Kyrie Irving was brilliant against the Celtics.
Getty Images

Strange how this holiday weekend homecoming worked out. Even though he was gesturing at the crowd to bring more noise, Irving seemed rattled in Game 3 in front of fewer than 5,000 fans. And yet with more than 17,000 fans in the house for Game 4, Brooklyn’s point guard-turned-shooting guard came across as focus and inspired … at least until that flying bottle nearly hit him in the head.

The perpetrator couldn’t steal all of Irving’s joy, and couldn’t erase the result’s enduring message: This is why you hire Kyrie Irving to play basketball for your team. So much time is spent breaking down his flaws as a teammate, and the holes in his approach, that it’s easy to forget the reasons we cared about him in the first place.

Irving is, as Steve Nash calls him, an all-world player. The same Boston fans who hated on him used to cheer for him, and hope he could someday hang championship banner No. 18.

The relationship unraveled, but the talent remained intact. Irving arrived in Brooklyn as a point guard who proved that he could not only win a championship (albeit with an all-time great at his side), but that he could also win a championship by sinking the biggest of Game 7 shots. Sometimes high-maintenance players are worth the maintenance.
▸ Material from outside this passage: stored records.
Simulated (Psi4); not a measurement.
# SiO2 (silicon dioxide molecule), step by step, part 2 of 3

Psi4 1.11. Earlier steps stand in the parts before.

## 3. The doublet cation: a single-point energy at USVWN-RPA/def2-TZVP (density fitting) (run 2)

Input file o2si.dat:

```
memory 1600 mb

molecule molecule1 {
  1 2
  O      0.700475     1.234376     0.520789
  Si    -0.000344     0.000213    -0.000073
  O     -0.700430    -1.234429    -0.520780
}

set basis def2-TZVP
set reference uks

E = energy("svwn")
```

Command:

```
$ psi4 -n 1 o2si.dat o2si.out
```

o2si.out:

Irving had 12 points at the end of the first quarter, 23 at the half, and 31 points and nine rebounds after three quarters Sunday.

“When Ky’s aggressive like that,” said James Harden, good for an absurd 18 assists, “nobody can guard him.”

In the middle of the third, Irving showed off the athleticism he rarely shows — swooping in for a put-back dunk off a Blake Griffin miss. Near the end of that quarter, he showed off some postseason competitiveness you like to see — refusing to help an opponent (Grant Williams) whose outstretched hands signaled that he expected to be lifted off the floor. Bill Russell, Larry Bird, and Red Auerbach would have approved.

In the game’s closing minutes, Irving swooped in again to tap in a Harden miss off the glass with his left hand. He was a whirling dervish for 41 minutes, and when he was done for the night, Irving stood with Kevin Durant near the bench. Durant had scored 42. The two of them were pointing at a stat sheet like giddy high school kids.

“I had a good feeling about him tonight,” Nash said of Irving, “and he was outstanding. I just loved his will.”

Nash gave his man a warm hug before he headed for the tunnel. Then came the bottle, and the commotion, and the condemnation. Now you know why Kyrie Irving felt the way he did about his return to Boston.

And now you remember why the Celtics traded for him in the first place.